Cynthia and Irwin Goldman looking at a wild carrot (left) and domesticated carrot (right). Photo by Nicola Twilley.

This episode, we tell the story of how the carrot became orange—and how, hundreds of years earlier, it first became purple and yellow. In a tale that involves art history, farmers' markets, and antioxidants, Goldman and his colleague Philipp Simon unravel clues about the carrot's history, bust carrot myths, and preview the carrot of the future. Is one color better for your health than another? Can carrots really help you see in the dark? Finally, what the heck is a baby carrot, and how did they take over, to the point that they now represent 70 percent of all carrots eaten in the U.S.? We talk to Tiffany Rolfe, the women who stole Doritos' tactics to get baby carrots out of the vegetable drawers and into the snack zone. Listen in now for all these stories and more!


Elements of the CPG "Eat 'Em Like Junk Food" campaign for baby carrots.

Episode Notes

Irwin Goldman

Irwin Goldman is a horticulturalist and vegetable breeder—he works on beets and onions as well as carrots—at the University of Wisconsin-Madison.

Philipp Simon

Philipp Simon is a USDA horticulturalist and carrot breeder based at the University of Wisconsin-Madison.

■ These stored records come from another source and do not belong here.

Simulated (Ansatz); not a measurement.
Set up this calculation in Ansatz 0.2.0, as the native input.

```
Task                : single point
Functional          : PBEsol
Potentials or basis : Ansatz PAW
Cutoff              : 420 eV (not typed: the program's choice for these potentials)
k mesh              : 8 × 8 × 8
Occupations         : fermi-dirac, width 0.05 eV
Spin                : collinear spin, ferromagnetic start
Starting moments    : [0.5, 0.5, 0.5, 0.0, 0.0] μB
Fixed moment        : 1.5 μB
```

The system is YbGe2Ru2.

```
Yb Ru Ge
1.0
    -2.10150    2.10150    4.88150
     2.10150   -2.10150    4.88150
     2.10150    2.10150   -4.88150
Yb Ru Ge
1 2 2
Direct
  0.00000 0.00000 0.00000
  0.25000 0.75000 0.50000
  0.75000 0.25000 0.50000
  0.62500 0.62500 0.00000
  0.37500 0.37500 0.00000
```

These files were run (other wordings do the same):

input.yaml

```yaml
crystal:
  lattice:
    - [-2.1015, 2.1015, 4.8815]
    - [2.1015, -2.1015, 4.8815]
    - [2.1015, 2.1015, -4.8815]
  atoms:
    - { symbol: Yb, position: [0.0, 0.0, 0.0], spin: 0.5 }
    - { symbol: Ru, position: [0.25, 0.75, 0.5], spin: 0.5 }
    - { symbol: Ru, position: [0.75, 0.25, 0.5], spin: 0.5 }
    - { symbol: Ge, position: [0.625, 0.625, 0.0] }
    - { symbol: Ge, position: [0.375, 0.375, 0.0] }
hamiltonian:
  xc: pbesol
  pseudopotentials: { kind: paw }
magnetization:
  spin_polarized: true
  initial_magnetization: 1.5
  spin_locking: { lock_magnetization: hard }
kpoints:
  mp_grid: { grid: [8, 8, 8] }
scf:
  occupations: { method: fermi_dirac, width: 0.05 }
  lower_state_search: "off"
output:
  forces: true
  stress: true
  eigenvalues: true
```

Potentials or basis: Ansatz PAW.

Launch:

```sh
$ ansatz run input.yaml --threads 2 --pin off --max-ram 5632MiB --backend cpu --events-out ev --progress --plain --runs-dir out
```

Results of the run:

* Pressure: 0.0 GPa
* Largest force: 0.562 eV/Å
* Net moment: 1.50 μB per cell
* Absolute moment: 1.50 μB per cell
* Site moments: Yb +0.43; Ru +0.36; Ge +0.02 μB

"Christ in the Home of Mary and Martha" by Pieter Aertsen, 1553, (oil on panel), Museum Boijmans Van Beuningen, Rotterdam, via the World Carrot Museum. This painting is one of the earliest depictions of an orange carrot in a work of art. Agronomist Otto Banga's original paper tracing the appearance of orange-colored carrots to The Netherlands can be found online here; this more recent paper advances the theory that orange carrots actually originated in southern Europe.

Tiffany Rolfe

Tiffany Rolfe is partner and chief creative officer at Co-collective. In 2011, as group creative director at Crispin Porter + Bogusky, she developed the "Eat 'Em Like Junk Food" campaign for baby carrots.